Subject: RE: Coallesce disk I/O
To: Chris Jepeway <jepeway@blasted-heath.com>
From: Gordon Waidhofer <gww@traakan.com>
List: tech-kern
Date: 01/28/2004 15:58:09
Nice post, Chris.

Capturing data at strategy() time, then
analyzing with simulators 'n' such sounds
pretty good. And reasonably cheap compared
to implementing working prototype. Neat idea.
Do you still have any of those tools around?

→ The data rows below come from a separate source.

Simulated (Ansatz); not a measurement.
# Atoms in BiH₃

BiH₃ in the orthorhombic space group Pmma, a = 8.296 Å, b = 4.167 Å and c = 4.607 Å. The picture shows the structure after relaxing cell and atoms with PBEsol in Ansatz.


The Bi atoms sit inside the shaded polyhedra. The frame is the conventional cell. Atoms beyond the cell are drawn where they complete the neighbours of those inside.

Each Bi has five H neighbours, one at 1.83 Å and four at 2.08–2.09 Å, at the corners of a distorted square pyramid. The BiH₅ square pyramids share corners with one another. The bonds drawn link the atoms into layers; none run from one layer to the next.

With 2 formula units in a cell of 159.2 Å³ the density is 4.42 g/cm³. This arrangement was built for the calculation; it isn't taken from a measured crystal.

I'm surprised by the 5% number. I'd thought
it would be higher. Much much higher. I've
seen coallescing typically turn 2.5 disk I/Os
per file op into an average of 1.2, about half.
Certain loads -- lots of write -- were more like
6:1. That was on a proprietary O/S and, as you
say, NetBSD is already doing a lot before strategy().
In your and Stephan's earlier work what increases
did you see?

Cheers,
	-gww

> -----Original Message-----
> From: tech-kern-owner@NetBSD.org [mailto:tech-kern-owner@NetBSD.org]On
> Behalf Of Chris Jepeway
> Sent: Wednesday, January 28, 2004 10:44 AM
> To: tech-kern@NetBSD.org
> Subject: Re: Coallesce disk I/O
> 
> 
> Well, lemme weigh in, here, if I may.
> 
> I think the VM tricks approach is simple enough that
> it makes sense to use it for exploratory purposes,
> to, as Stephan says, see if there's a dead rabbit
> or gold down at the end of the "how to coalesce
> I/O" hole.  If gold, fooling around with the
> next step of firming up the implementation
> makes sense.  If stinky dead rabbit, well, drop
> it in favor of other improvements that give
> more bang for the buck.
> 
> Anecdotal testing--compiling GENERIC on a SCSI
> disk manufactured in the past 5 yrs--showed that
> 5% of the buffers delivered to strategy were
> coalescable, and that coalescing them improved
> disk throughput by a corresponding 5%.  As for
> execution time, good news/bad news: no extra
> CPU time, neither user nor sys; but no better
> wall-clock time, either.  At least, that's
> what I recall.
> 
> So, what do I think you can tell from this?
> 
>     o  there are some I/O requests that can be
>        coalesced (at one point, it had been
>        put forth that there wouldn't be
>        that many, since UVM/UBC/UFS were
>        pretty smart about read-ahead and
>        write-behind); these are presumed
>        to be meta-data writes, but that
>        was never confirmed
> 
>     o  on an 800MHz AMD Duron, the overhead
>        of coalescing I/O via VM tricks isn't all
>        that much (since there's no change
>        in CPU times for the compiles)
> 
>     o  it'd be easy enough to test how much
>        coalescing I/O would help out w/
>        whatever's going on in -current;
>        if the meta-data theory is correct,
>        maybe the bolus of softdep data
>        could be softened up by coalescing
> 
> I'd jump in and do some tests w/ -current, but my devel/test environments
> are more-or-less toast.  I'm trying to resurrect them, but what with
> this, that, and the other thing, it'll be 2 weeks or so b/4 I
> could run any benchmarks.  Meanwhile, I'd be glad to work w/ anybody
> interested in using the patches at http://www.blasted-heath.com/nbsd/cluster/
> to get solid numbers from -current.  If the patches, for instance, no
> longer apply cleanly, I think I've got enough infrastructure left to
> cook up a set that would work.
> 
> Any takers?
> 
> Chris.
>